Friday, August 12, 2016

Gooseberry Cove and Devil's Hill Falls

It's only early in the season, but already I've done several new hikes that I never knew existed on Cape Breton Island until recently.  I was lucky enough to recently knock two off my list in one day - Gooseberry Cove and Devil's Hill Falls.

I was undecided when my chosen morning to do these hikes arrived because it was calling for rain and the weather was changing every 5 minutes.  First it said sun and cloud.  Than it said mostly cloudy with showers.  Than it said heavy showers.  Finally, I stopped checking and took a chance and headed towards Louisbourg.

I made it to the turn off to Little Lorraine and located the stretch of road where the trail was said to be located.  The directions I found online said to drive a few kilometers down and park on the left side of the road.  I assumed the tail would be on the left side and was looking for it when all of a sudden, I realized I was in Main-a-dieu and must have missed it.  I turned around and, this time, set my GPS to take me right to the trail...and of course, the trail was on the other side of the road.

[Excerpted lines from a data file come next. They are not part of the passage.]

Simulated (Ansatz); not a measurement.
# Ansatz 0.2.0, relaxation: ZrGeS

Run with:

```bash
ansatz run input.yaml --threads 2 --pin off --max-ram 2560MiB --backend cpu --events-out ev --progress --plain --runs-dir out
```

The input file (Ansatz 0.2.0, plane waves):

It looked like I could drive up the road leading to Gooseberry Cove but I wasn't taking any chances in an old gravel road in the Spring.  I grabbed my camera, changed into my hiking boots and walked along a somewhat rough but seemingly driveable road.  It was apparent that someone drove up there recently because there were fresh tire tracks.  I saw more evidence of recent visitors when I reached the parking area near the beach; empty lobster claws and an empty bottle of Bud.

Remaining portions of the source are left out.